The U.S. Federal Reserve's outlook for rising interest rates had
already illustrated the diverging path from other advanced
economies, pushing the dollar to a six-year high against the yen,
but it was underscored even more firmly in Europe as the ECB opened
its liquidity taps again.
Two-and-a-half years on from its last injection of long-term funding
that pushed a trillion euros into Europe's markets, banks this time
took a much more restrained 83 billion that was well below the 133
billion traders had been expecting.
The launch of the scheme is the central plank of the ECB's efforts
to coax reluctant banks to lend more and fire up the bloc's flagging
economy. Alongside a yet-to-be-detailed asset purchase program, it
hopes to hit the 1 trillion mark again.
Berenberg’s chief economist Holger Schmieding called it "a
disappointing result for the ECB," and said "the low takeup ... will
likely strengthen the voice of those who argue that, to really make
an impact, the ECB would have to buy major amounts of sovereign
bonds."
Some top ECB members have already hinted at bond buying and the euro
and German bond yields nudged down and European shares climbed as
bets on such a move gained traction.
With Scottish voters hitting the polls on what looked likely to be
an extremely close vote on independence it also relieved some of the
pressure on the FTSE in London.
France's CAC40 and the Dax in Germany jumped 0.7 and 1 percent
respectively.
While the ECB is reluctant to overstep rules that prevent it from
financing governments by buying sovereign debt, it could do so to
ensure inflation - currently just above zero in the euro zone - goes
back to near 2 percent.
Spanish, Italian and Portuguese stocks and bonds all extended
earlier gains and QE bets bubbled, while futures prices also pointed
to a solid 0.4 percent rise for the S&P 500 when Wall Street opens.
FED GONE
The Fed had maintained language on Wednesday suggesting that rate
hikes would not happen for a "considerable time," but it also
indicated its policymakers think it could raise borrowing costs
faster than expected when it starts moving. [TOP/CEN]
The upshot was that the euro <EUR=> skidded to a 14-month trough
before stabilizing in Europe, while gold <XAU=> hit an eight-month
low as the dollar swept higher across the board, a move many
investors have been itching to wager on all year.

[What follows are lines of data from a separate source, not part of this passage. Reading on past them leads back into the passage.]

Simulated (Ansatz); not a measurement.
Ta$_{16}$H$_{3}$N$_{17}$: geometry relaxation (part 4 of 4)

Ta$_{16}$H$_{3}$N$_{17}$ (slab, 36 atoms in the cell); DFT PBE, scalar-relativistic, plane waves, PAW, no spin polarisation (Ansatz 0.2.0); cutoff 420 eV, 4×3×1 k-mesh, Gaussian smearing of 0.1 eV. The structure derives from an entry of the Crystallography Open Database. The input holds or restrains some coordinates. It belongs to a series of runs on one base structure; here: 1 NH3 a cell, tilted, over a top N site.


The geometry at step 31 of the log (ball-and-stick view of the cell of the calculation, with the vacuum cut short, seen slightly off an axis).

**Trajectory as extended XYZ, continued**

"The Fed clearly signaled overnight that although it is not
imminent, they are increasingly confident they will start raising
rates next year," said Lee Hardman, a strategist with Bank of
Tokyo-Mitsubishi UFJ in London.
Asia's reception had been mixed, with MSCI's index of ex-Japan Asian
shares falling to 12-week lows, on the specter of rising U.S. rates
and slower economic growth in China, though a weak yen saw Japanese
shares jump.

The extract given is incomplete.